A Leon County decision to spend $7,000 on a menorah is becoming a holiday headache. The county said ok to a request to help fund a menorah for the courthouse lawn. Now, the ACLU is threatening to sue.
The rabbi who got the debate started points out if the county spends public money on Christmas trees, it's only fair that they do the same for a menorah, but a well-intentioned county donation has turned into a potential lawsuit.
At Tallahassee's metal supermarket, welders are working to finish an 18-foot, half-ton menorah.
"It means to me sending a message of liberty for all, just like the U.S. flag. A message of freedom of religion, liberty for all,” said Rabbi Schneur Oirechman
Rabbi Schneur Oirechman moved here from Israel. He commissioned the $10,000 menorah, and then got the county to chip in. The menorah is set to join the Christmas tree on the courthouse lawn, but after the county commission approved thousands in funding for the menorah, the ACLU said not so fast, and according to Larry Spalding, it was members of the Jewish community who raised a fuss.
"The people that contacted us believe, for example, if the government were to use taxpayer money to purchase Christian religious symbols, that would be inappropriate. They also believe if we use taxpayer money to purchase Jewish religious symbols, that too is inappropriate," said Larry Spalding of the American Civil Liberties Union.
But the rabbi says if Christmas trees aren't necessarily religious, neither is a menorah.
"We said if Hanukkah today is also a cultural holiday, and the menorah is part of cultural holiday decorations. So, if you paid for Christmas tree decorations, pay for this too."
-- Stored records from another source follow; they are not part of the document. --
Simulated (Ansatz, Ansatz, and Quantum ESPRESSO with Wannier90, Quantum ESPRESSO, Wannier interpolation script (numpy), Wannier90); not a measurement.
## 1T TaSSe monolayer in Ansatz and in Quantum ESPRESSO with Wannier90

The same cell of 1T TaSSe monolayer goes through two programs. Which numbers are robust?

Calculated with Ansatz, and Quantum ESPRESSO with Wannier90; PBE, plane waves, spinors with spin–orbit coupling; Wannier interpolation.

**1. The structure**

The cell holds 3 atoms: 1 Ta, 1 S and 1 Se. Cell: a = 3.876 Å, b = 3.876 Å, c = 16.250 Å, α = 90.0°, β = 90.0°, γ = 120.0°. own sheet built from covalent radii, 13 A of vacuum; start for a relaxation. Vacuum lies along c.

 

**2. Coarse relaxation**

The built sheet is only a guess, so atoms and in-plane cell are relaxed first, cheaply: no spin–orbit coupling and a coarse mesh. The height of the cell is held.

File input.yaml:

Sounds simple, but now this mega-menorah has sparked a debate over holiday decorations. Leon County commissioners will have a special meeting Tuesday afternoon to consider the issue of holiday decorations.
The rabbi is willing to withdraw the request for public funding. It could settle the issue, but there is a public ceremony planned to light the menorah Sunday evening at the courthouse, and the ACLU may take issue with that ceremony as well.